Once I understood this, I realised how the two processes, which are clearly very different, could have been separate from each other in the past: it’s only current educational systems that have linked them together, for convenience’ sake. And then: what does a person actually need to write? If you are a person of any note or importance and cannot write, you can have someone who will do that for you. People in India still make their living as public scribes for those who cannot write, but may occasionally need something written out for them. Perhaps you only need to write lists, or figures. You may need to make a mark to authenticate a document. But do you have a need to write in sentences? And to learn all that complicated stuff?

Then I found myself thinking about the advent of technology, and the difference it may make or be making to these processes. Gone is the need for pencil control and other fine motor skills when there is a keyboard, either physical or on-screen, to produce perfect, identical letters for you. And I suppose a grammar checker – bane of my life – can help you identify when you haven’t formed a proper sentence. Spellcheckers can allegedly help with correct spelling, although I used to remind students that a spellchecker is only as intelligent as the person using one. But technology can’t frame proper sentences for you: you have to be able to structure and articulate what you want to say first…

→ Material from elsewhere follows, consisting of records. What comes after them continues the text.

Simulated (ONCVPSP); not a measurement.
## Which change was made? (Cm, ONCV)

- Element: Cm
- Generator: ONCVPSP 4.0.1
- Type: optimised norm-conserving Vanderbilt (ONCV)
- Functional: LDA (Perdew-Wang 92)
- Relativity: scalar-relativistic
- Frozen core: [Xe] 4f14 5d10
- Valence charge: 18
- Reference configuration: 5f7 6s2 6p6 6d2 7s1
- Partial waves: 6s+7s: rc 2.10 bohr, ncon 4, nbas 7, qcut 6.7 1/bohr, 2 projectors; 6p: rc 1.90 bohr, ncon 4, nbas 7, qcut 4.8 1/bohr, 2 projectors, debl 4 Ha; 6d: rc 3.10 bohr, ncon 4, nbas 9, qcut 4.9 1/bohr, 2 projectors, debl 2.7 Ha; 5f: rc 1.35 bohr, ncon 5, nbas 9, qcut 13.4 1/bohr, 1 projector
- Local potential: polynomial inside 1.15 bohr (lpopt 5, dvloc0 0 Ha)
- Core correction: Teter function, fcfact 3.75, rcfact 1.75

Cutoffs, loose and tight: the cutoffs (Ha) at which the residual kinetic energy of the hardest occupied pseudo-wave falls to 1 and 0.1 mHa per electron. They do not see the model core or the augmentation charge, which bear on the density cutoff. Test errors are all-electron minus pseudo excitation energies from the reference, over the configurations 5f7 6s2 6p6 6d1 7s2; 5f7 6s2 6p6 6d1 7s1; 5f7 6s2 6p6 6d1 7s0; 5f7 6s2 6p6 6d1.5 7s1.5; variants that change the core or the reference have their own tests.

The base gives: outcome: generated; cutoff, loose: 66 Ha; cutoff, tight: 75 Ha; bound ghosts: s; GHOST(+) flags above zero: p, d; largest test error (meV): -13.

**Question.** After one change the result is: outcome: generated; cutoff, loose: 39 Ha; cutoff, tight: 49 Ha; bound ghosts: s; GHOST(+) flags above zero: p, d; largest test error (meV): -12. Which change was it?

I’ve often wondered why there hasn’t been that much progress in ‘speak-write’ technology (even Orwell had it working perfectly in the Ministry of Truth in Nineteen Eighty-four), and I can see that apart from removing the need for any keyboard skills at all, it will not advance the work of a non-writer any further than we have currently progressed.

And yet, writing skills are disappearing: many students do so much of their work using keyboards that they cannot write an essay longhand any more, and universities are working out how to allow students to complete examination papers using computers. If your smartphone can contain everything that you might ever have needed pen and paper for in the past, where does that leave the future of writing? I don’t know where we will end up in the future, but I do find questions like these absolutely fascinating…

On 31 October, 1517

October 13, 2017

All sorts of things have been reminding me of October 31 being the 500th anniversary of Martin Luther‘s 95 theses, whether or not these were actually nailed to the church door in Wittenberg. Having a Catholic school education in England in the 1960s was an interesting experience, as there was still some of the feeling of being a member of a persecuted minority in the air; we were presented with a sketchy outline of the split in the Church as part of history lessons at primary school. Moving to a secondary school where the Anglican Church was the norm and saw itself as continuous with the church brought to England by Augustine at the end of the sixth century, I was offered an account of events from an opposite perspective, together with no small amount of mockery of Catholic beliefs and practices. Then I moved to a Catholic secondary school and got everything in more detail from the ‘right’ perspective again…

I suppose those experiences were useful in terms of teaching me about different viewpoints; they certainly got me interested in what could have caused such major ructions at the heart of Christianity. I’m still learning, and there’s an excellent explanation of the doctrine of justification by faith alone in this week’s edition of The Tablet.

My travels have taught me how different the Reformation was in Germany compared with England; in Germany there seems to have been much more of a continuation than a violent rupture; no mass iconoclasm such as destroyed so many cultural riches in England. I continue to be appalled by the vandalism and wanton destruction of Henry VIII’s reign.

There are three writers who I’ve found very helpful in developing knowledge and understanding of the religious issues and historical events. One is a Catholic priest who wrote in the 1950s, Philip Hughes, who wrote a short volume on the Reformation in general, and a second, monumental tome, The Reformation in England, which details the demolition of Catholic England.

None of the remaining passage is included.